Rangoon Woman in Police Station Death Plunge

WEDNESDAY, 28 MARCH 2012

Fury has gripped Rangoon after an ethnic Shan woman fell to her death from a police station after three days of relentless interrogation by Bureau of Special Investigations officers.

Nang Wo Phan died at 5 am on March 24 after plummeting five floors from the bureau office building in Kyauktada Township in center of the former capital.

Reports claim that the 20-year-old was not allowed home at any point during the interrogation and was obviously extremely scared during her ordeal.

She was married to a Japanese man who purchased a large amount of property in Rangoon under her name. Then another man who worked at their house duped her out of some land, so she reported the matter to Hlaing Tharya Township police station.

Nang Wo Phan, originally from Mong Pahlyo Township in Shan State, asked police officers to investigate the matter but they decided to hand the case over to Bureau of Special Investigations, according to her lawyer Ei Ei Aung.

“She was taken by the police on March 21 and interrogated for the whole night and was very scared—the police left her alone in the room—and then it was on March 24 that she fell from the window,” Ei Ei Aung told Yangon Press International.

Bureau of Special Investigations officers have refused to disclose any information about the incident and even intimidated nearby office workers not to discuss what happened, prompting an angry response from the public.

“That organization is run by thugs,” said The Irrawaddy reader Zaw Min Lay. “When I was there, I saw by myself that people died while being investigated. They torture innocent people all the time. There is no limit for them to do the same thing to anyone. Criminals!”

Another reader, Nay San Thu, said: “Why do they keep it secret? This is a very sad news. Who can solve this criminal case truthfully? The president should take this case seriously if he really wants to build a democratic country.”

Nang Wo Phan’s funeral was held at a cemetery Hlaing Tharya Township, on Monday. Police attended the event and even prohibited her family from talking to the media, claim journalists present at the time.

One Bureau of Special Investigations officer who spoke to The Irrawaddy on condition of anonymity said his colleagues are extremely worried that their superiors in Naypyidaw hear what occurred.

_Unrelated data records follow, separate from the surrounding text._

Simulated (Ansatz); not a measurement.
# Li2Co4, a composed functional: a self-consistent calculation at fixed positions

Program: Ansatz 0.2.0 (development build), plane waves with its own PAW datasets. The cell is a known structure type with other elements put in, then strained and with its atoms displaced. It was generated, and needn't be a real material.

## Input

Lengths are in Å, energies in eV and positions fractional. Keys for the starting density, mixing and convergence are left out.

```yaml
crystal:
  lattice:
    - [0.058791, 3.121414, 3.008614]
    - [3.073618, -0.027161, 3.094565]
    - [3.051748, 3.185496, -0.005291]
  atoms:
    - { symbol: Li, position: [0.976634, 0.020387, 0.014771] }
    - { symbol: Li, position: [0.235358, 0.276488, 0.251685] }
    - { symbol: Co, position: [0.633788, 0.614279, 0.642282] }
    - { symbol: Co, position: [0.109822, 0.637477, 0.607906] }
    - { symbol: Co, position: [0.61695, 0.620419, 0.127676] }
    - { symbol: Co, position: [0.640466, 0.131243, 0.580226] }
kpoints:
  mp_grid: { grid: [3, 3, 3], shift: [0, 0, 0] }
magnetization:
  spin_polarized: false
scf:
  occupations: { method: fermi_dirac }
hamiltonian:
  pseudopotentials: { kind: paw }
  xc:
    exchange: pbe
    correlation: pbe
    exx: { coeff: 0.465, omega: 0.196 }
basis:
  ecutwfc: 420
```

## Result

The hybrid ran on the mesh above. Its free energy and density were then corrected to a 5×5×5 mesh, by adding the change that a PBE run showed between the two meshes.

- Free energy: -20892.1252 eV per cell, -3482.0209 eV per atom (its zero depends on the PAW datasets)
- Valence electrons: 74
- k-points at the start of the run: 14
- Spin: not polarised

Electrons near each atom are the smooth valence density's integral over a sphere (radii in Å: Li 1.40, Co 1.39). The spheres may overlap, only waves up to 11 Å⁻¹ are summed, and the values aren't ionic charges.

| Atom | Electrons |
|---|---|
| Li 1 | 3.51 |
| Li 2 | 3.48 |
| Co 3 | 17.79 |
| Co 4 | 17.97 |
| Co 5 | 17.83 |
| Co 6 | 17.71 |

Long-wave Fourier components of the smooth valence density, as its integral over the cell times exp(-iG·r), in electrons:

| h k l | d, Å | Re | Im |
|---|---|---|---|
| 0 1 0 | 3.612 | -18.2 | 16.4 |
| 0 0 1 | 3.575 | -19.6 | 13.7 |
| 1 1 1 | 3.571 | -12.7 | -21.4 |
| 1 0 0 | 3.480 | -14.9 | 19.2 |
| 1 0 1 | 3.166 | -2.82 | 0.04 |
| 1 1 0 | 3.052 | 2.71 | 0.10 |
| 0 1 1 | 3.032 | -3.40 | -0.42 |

“They are worried this will cause a big problem if anyone knows what happened,” he said. “Everyone in the office has been told not to answer any questions about this incident. If this is known outside then our officers will lose their dignity and respect.”

Col Tin Win, minister for security of Rangoon Division, played down the incident when speaking to Rangoon-based journal Venus News.

“During interrogation she had a dizzy spell and started to vomit and then fell out of the window,” he said.

Ye Tun, a Member of Parliament for the Shan Nationalities Democratic Party representing Thibaw Township in Shan State, said he was going to bring up the matter in Parliament in order to force a thorough investigation of the case.